Reflections From Gombe - Elizabeth Lonsdorf

“What Gombe means to me”

by Elizabeth Lonsdorf

Like other young girls, I grew up fascinated by animals and watching nature shows on TV.  Jane Goodall’s stories in the pages of National Geographic magazine and the subsequent documentaries had me transfixed by this brave young woman, with no formal training, who was living in the wilds of Africa to study chimpanzees. I went off to college at Duke University fully intending to be a lawyer (as arguing was something for which I had a particular talent),  but a pre-freshman program of hiking and camping in the Blue Ridge Mountains immediately changed  those goals – I knew I wanted my work to have something to do with the outdoors. I was lucky enough at Duke to have supportive professors who encouraged my interests in animals and their behavior, and throughout my undergraduate career I conducted research studies at the Duke University Primate Center. 

During my senior year, two profound events shaped my future. First, my professors convinced me that people could actually make a living watching animals -- I just had to obtain a graduate degree. Secondly, Jane Goodall came to speak at an event put on by the primate center. As is her usual, she utterly transfixed the audience with her stories about the Gombe chimpanzees, their behavior and the conservation plight of apes around the world. There were actual tears in my eyes as the lecture concluded and I quickly lined up with the other guests for a chance to have her sign a recent National Geographic feature article and meet her in person. My mother was with me at this event, and she stood in the long line with me. To her great shock, when it came my turn to meet Jane, I was rendered speechless (not a state my mother had ever seen me in) and was only able to mumble a few key statements like ‘wonderful, amazing, thank you’. After Jane’s visit, I redoubled my efforts to gain more research experience so that I could submit a competitive graduate school application.

To my great surprise, I was offered an interview at the University of Minnesota with Dr. Anne Pusey, who was Director of the Jane Goodall Institute’s Center for Primate Studies at the university. Jane had given Anne (a former student) permission to organize, digitize and serve as a steward of all of the data collected over the now decades of work on the Gombe chimpanzees, and Anne was looking for students to work on this incredible resource. I was offered other graduate school positions, but the chance to work on the Gombe data was a dream come true, and so I moved to the great white north to begin my PhD program. Jane came to visit in my first year of graduate school, and I had the opportunity to speak to her about my research interests (and this time, I was actually able to speak). She was brilliant and encouraging and I was in utter disbelief that I was actually discussing these things with her and that I was about to go out to Gombe to begin collecting data.

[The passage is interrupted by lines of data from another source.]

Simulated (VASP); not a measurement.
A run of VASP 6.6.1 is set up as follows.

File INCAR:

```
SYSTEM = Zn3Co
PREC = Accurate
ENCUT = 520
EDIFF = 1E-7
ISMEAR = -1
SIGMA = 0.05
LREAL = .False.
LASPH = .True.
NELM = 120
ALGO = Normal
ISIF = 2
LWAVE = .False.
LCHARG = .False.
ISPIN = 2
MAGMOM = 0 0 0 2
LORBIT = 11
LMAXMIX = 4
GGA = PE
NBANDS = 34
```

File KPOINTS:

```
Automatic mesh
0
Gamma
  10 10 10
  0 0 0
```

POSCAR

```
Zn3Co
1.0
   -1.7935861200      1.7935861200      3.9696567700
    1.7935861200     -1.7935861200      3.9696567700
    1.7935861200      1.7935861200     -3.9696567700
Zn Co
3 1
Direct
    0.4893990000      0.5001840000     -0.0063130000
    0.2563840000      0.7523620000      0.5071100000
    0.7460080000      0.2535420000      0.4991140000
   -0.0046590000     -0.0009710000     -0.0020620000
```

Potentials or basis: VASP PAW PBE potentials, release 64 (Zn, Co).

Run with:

Shortly thereafter, I made my first trip to Gombe. Gombe can only be described by words like ‘magical, idyllic, a paradise’. With a thick, beautiful, green forest covering a steep slope up to rift escarpment and all the way down to a narrow pebble beach fronting the shores of the carribean-teal Lake Tanganyika. My first day in the forest, with Dr. Shadrack Kamenya, I came upon Gombe’s second celebrity – the chimpanzee Fifi. I got a lump in my throat as I watched this chimpanzee, who I had seen so many times on TV, romp, play and rest with her family. She boosted little Flirt up with her feet in her typical airplane pose and tickled her, then turned and looked straight into my eyes and held my gaze for almost 10 seconds….I was hooked. Over the next 4 years, I watched mother chimpanzees and their families as I studied infant development of tool use skills. I had to opportunity to be with Jane at Gombe during one of my trips, and we took a long walk together down to the southern part of the park. As I walked with her, she pointed out certain places, told me stories, commented on the other wildlife and I furiously tried to imprint those moments in my memory. With girlish delight, she pointed out and picked up a forest snail, saying ‘Isn’t it beautiful?’ and planting a kiss on it. It was a walk I will never forget.

So, what has Gombe and Jane meant to me? There is no doubt that Jane, Anne, Gombe and the chimpanzees have made me who I am today. I am now the Director of the Lester E. Fisher Center for the Study and Conservation of Apes at Lincoln Park Zoo, and continue to work to study, understand and conserve great apes. I still work closely with the Jane Goodall Institute and the staff and other researchers centered at the Gombe Stream Research Centre. I love my work, both personally and professionally and will be forever grateful to Jane and her colleagues who initiated and, to this day, continue the long and great research tradition of the Gombe chimpanzees.